On a May evening in 1905, Robert Sengstacke
Abbott appeared on the streets of Chicago selling
his four-page Chicago Defender, proclaiming it “the
only two-cent weekly in the city.” Using his
landlady’s kitchen table as his desk, Abbott was
the newspaper’s publisher, editor, reporting staff,
business manager and sales force.

Born in Georgia to former slaves, Abbott learned
the printing trade at Hampton Institute in Virginia.
He moved to Chicago in 1897 and worked odd jobs
while earning a law degree at Kent College of Law.

Racial discrimination made it virtually impossible for Abbott to earn a living as a printer or lawyer. Instead he turned to journalism.

Abbott’s fierce opposition to racism and his entrepreneurial skills elevated the Defender to national prominence. Abbott recruited entertainers and Pullman porters to distribute the paper across the nation, providing them with newspaper coverage in return.

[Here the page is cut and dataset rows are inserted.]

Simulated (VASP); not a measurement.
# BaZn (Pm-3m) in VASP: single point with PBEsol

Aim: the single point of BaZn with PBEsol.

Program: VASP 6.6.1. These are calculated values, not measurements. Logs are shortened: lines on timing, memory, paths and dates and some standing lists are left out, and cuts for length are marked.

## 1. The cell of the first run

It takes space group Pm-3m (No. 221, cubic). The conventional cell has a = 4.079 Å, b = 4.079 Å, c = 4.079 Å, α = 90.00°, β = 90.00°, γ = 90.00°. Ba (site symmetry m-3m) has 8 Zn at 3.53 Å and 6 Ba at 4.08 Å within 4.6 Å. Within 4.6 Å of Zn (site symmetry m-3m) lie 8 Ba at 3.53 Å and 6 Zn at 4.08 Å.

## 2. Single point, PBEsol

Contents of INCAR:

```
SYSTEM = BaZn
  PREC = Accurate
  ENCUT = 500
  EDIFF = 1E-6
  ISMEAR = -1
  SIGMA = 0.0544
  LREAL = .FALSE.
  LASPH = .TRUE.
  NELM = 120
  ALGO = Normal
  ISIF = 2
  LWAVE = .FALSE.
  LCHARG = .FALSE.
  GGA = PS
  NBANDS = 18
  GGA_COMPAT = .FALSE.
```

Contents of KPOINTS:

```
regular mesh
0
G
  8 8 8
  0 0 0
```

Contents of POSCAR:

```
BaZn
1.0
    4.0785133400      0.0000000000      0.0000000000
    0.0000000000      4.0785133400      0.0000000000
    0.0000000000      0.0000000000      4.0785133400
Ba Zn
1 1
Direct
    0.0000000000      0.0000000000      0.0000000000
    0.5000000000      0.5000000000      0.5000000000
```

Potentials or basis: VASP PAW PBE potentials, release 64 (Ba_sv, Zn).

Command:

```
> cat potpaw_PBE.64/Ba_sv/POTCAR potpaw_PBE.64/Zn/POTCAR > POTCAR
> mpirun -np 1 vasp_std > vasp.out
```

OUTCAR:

Abbott built the Defender into one of the nation’s most influential African-American publications and he is widely regarded as the greatest single force in African-American journalism. His paper’s success made Abbott one of the nation’s first African-American millionaires. He purchased a house at 4742 South Grand Boulevard (now King Drive) in 1926 and lived there until his death.